I was pleasantly surprised that this trick helped to keep me grounded and better manage my anger.  

That was until a friend of mine reached out to vent about one of his son’s teachers.

This friend is a former colleague and current administrator.  We have a strong enough relationship that we can “bust each other’s chops.” In fact, he often likes to poke fun at some of my “Pollyanna” articles. He once teased,  “I have your next piece: ‘Be nice to kids, don’t give homework, and let them play’.” I had to chuckle and also reflect that maybe it was time for an article with a different angle.  
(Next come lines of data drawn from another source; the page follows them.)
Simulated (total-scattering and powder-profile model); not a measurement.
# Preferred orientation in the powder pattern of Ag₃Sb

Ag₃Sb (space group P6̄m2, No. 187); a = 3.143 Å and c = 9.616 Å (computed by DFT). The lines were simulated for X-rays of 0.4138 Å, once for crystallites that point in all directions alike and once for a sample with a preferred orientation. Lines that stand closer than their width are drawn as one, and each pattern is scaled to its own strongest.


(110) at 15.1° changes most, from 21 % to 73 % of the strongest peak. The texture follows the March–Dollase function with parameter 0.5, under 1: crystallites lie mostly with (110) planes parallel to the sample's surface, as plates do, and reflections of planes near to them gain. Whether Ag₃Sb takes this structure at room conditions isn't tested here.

I could tell though that this was not one of those conversations. I could tell he was sharing something important and something that upset him.   I was just about to spew this quote on him that my new buddy Ryan Holiday had shared:

“How much more harmful are the consequences of anger and grief than the circumstances that aroused them in us!”

—Marcus Aurelius, Meditations, 11.18.8

That was until he told me the story and shared the email he had received from one of his son’s teachers.  After reading the email it didn’t matter how many lists I burned, times I meditated, or how many books I read, my new found anger was not going to go away.  

His son’s IEP teacher sent an email to the principal and other teachers, disparaging my friend and his son. What she didn’t realize was she had mistakenly included dad on the email.  

“I had a meeting with dad and suggested a self contained science class, which he is completely against, he can’t handle the work, he can’t focus to save his life, he is unmotivated and lazy, the only thing he seems to like or be good at is walking in the halls with his headphones on.”  Dad won’t like it, but it is what it is, dad just doesn’t get it he has unrealistic expectations.”

NO IT IS NOT…IT IS NOT “IT IS WHAT IT IS” when it comes to students.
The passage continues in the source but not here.